If they’ve convinced those lawmakers in swing districts their passion is real — and could cost them their seats in the 2018 midterms — it could translate into a long-term Democratic victory over conservatives in setting the nation’s health care policy.
As President Donald Trump makes another push to repeal Obamacare around the 100-day mark of his tenure in office, House Speaker Paul Ryan and Republicans appear to have solved their problems with hardline conservatives but haven’t yet rounded up enough support from moderates to give Trump the 216 votes he needs.
Already, the White House’s hopes of a vote this week were dashed, with mostly moderate Republicans either opposing the measure or refusing to take a public position and Ryan saying he won’t move forward with a bill that’s at risk of being defeated on the House floor.
“What we’re seeing is that the famed negotiator can’t deliver,” House Democratic Caucus Chairman Joe Crowley of New York said at an event hosted by the liberal think tank Center for American Progress. “And the consequences are no longer limited to shareholders or investors. It’s the American people who suffer.”

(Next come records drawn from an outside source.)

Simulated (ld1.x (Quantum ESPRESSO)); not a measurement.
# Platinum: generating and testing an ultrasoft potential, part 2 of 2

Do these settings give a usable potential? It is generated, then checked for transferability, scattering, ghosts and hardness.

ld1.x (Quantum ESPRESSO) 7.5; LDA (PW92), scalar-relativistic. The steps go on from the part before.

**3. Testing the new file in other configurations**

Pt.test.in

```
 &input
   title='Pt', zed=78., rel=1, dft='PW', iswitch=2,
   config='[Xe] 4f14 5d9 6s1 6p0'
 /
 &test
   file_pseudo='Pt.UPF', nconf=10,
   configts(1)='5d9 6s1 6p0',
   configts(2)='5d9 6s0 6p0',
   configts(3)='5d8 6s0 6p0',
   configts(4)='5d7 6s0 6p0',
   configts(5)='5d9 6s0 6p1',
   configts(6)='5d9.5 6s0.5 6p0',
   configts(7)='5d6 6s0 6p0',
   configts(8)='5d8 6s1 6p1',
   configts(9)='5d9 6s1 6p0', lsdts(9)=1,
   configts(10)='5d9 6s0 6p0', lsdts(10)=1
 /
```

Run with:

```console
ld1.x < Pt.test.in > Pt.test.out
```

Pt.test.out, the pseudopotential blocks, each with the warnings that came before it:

While Trump and Ryan have the most on the line, the strategies and tactics that have driven the Democratic resistance to Trump — particularly on health care — in recent months also face a stress test.
A deal that got hardline conservatives on board with Obamacare repeal-and-replace legislation they’d previously opposed has left the bill’s fate solely in the hands of more moderate Republicans.
Those Republicans are the lawmakers who typically face the toughest re-election fights — and are the ones progressives have targeted most heavily through town hall protests and more.
“I spent the whole work period hearing from people pissed about pre-existing conditions,” one moderate lawmaker told CNN on Wednesday
The progressive groups leading these protests — Indivisible chapters, MoveOn.org and others — say they’ve seen signs of turning enough moderates to block Trump and Ryan from ever moving an Obamacare repeal.
“You have anonymous Republicans walking around the Capitol and telling reporters they’re scared to vote for Trumpcare because they’ll lose their job,” said Indivisible chief communications officer Sarah Dohl.
Pointing to moderate Republicans from Colorado and Pennsylvania who have recently announced they oppose the new legislation, Dohl said: “Just look at Mike Coffman, Pat Meehan, who were previously ‘yes’ or undecided on Trumpcare last time around and have now announced they’re opposed — these are two men who have been endlessly pressured by local groups of constituents at home. The pressure is working.”
Two moderate lawmakers who had supported an earlier version of the bill say a new one with tweaks to appease the Freedom Caucus could cost the GOP their support
Rep. Mario Diaz-Balart, R-Florida, said he is trying to understand how changes — in the form of a Rep. Tom MacArthur amendment — makes things better, but has some concerns.
“There are a lot of red flags,” he said.
Another moderate House Republican, Brian Mast of Florida, told CNN he’s undecided on the latest health care tweak, saying he still needed to read it. He was a “yes” on the last version of the bill.
The MacArthur amendment gives states broader ability to opt out of Obamacare regulations and roll back protections for individuals with pre-existing conditions.
Rep. Charlie Dent, a moderate Republican from Pennsylvania, called it “an exercise in blame shifting.”
To be sure, the left isn’t casting a potential vote on health care as a do-or-die moment — saying they’ll have an opportunity to force moderate Republicans to pay a price in the 2018 midterms if they do repeal Obamacare and replace it with a law that removes cost protections for those with pre-existing conditions, among other changes.
“You will see the impact of the resistance in one of two ways: either this bill will fail, or voters will send many of the Republicans who voted for this bill packing in 2018,” said Anna Galland, the executive director of MoveOn.org.
“We hope it’s the first,” Galland said, “but the second is possible too.”